Alex Katouzian

Executive Vice President and General Manager, Client Computing and Physical AI Group

Alex Katouzian is executive vice president and general manager of the Client Computing and Physical AI Group at Intel Corporation, reporting directly to the CEO. He leads Intel’s client computing business and physical AI strategy, with responsibility for strengthening the company’s roadmap, improving execution, and aligning Intel’s client computing portfolio with emerging physical AI systems that span robotics, autonomous machines, and other AI devices.

Katouzian brings deep technical expertise, strong operational discipline, and decades of experience building and scaling global compute platforms. He and his team are focused on strengthening Intel’s roadmap and aligning client computing and engineering groups as the company accelerates its transformation and execution agenda. Under his leadership, the team will help Intel reimagine client computing beyond the traditional PC and position the business for the next wave of growth in physical AI.

Before joining Intel, Katouzian spent more than two decades at Qualcomm Technologies, where he most recently served as executive vice president and group general manager of mobile handset, compute, XR, wearables, and personal AI businesses. He led teams responsible for delivering premium platforms that power smartphones, PCs, tablets, handheld gaming, mixed reality and augmented reality glasses, smart watches, and advanced audio headsets.

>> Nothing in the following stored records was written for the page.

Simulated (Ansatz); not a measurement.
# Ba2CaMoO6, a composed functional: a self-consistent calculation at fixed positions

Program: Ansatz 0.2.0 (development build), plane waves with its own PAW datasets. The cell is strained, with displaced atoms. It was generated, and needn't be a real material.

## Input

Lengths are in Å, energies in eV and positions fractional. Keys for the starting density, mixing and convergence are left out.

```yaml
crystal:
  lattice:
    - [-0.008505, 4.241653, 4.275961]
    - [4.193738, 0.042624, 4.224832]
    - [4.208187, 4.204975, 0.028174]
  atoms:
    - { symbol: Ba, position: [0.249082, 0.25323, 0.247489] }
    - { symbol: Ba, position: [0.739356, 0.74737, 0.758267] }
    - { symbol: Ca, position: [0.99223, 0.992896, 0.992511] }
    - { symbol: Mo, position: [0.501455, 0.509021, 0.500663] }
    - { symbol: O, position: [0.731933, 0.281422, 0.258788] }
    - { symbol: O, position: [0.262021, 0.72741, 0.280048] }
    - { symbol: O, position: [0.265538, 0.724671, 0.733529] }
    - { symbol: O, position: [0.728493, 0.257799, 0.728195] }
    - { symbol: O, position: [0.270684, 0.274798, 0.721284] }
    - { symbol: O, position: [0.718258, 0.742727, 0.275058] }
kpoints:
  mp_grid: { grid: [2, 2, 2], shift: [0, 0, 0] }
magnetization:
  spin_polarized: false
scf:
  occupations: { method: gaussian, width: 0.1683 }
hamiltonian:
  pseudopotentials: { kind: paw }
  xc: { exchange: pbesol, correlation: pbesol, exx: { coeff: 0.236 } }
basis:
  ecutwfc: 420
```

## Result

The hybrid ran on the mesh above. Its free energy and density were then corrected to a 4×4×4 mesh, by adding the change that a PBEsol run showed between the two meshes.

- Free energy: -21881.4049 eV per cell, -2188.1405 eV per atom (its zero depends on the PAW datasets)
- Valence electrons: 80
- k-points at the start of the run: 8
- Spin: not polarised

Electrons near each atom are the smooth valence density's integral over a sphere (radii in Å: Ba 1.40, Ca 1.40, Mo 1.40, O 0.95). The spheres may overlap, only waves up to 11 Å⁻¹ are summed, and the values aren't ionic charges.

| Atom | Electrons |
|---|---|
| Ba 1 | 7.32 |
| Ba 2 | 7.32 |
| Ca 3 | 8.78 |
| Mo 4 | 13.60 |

Katouzian has more than 35 years of experience in multimedia and wireless systems, leading teams, and building full-stack silicon and software solutions that define premium user experiences.

Earlier in his career, he held engineering and product management roles at Rockwell Semiconductor and Conexant Systems, working on graphics, multimedia, and cellular wireless semiconductor products.

Katouzian earned a bachelor’s degree in electrical engineering from the University of California, San Diego, with a focus on control systems and semiconductor physics.